I VERY much dislike such webpages where there is no information what it is. Stop assuming some knowledge and start of the webpage with a two line description of what the project is.


The name of the project tells you what it does. If you don't understand from the name of the project, you'll certainly have no use for it.


It's a hash container, right? I do have a use for it, but it took some serious investigation to find out anything about it. The poster you replied to was spot on.


Come on, there's even a Wikipedia page for it: http://en.wikipedia.org/wiki/MurmurHash


If someone manages to port the 64-bit version to Java (which probably requires some JNI or JNA work), I would be very happy.


I just ported it to Java. It took me five minutes.

It's 40 lines of C++, most of which are of the `k *= m;` variety. You literally paste in the C++, fix the type declarations, and replace the point increment looping with standard indexed array iteration. Remember to replace `const` with `final` and you're done.

Using JNI for a high-speed hash function makes only slightly more sense than putting a SOAP interface on it.


Yes, and those "k = m" lines are the problem! Those assume unsigned* types! And 64-bit integers! Those multiplications and other operations are all wrong!

You didn't port this to Java, you ported a broken algorithm to Java. Way to go, though.


Sorry, not 64-bit integers but you get my drift.


What puzzled me here was that it took so many years for someone to optimize this. I looked at the code and dug around for 'barrel shifters'.

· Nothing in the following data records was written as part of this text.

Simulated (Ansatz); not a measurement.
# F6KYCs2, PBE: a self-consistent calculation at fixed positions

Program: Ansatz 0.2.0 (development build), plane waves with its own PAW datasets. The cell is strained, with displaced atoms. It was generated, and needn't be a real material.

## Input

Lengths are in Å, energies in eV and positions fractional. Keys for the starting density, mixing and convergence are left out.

Funnily enough, this page http://answers.google.com/answers/threadview?id=388350 says that in 1986 both the i386 and 68030 came with one, but it was missing from the Pentium 4.


I doubt the Pentium 4 had no barrel shifter, as its shift instructions have single-cycle latency. It does seem, however, that the Prescott can do rotate instructions in one cycle while the Northwood took 4 (thanks, Mubench!).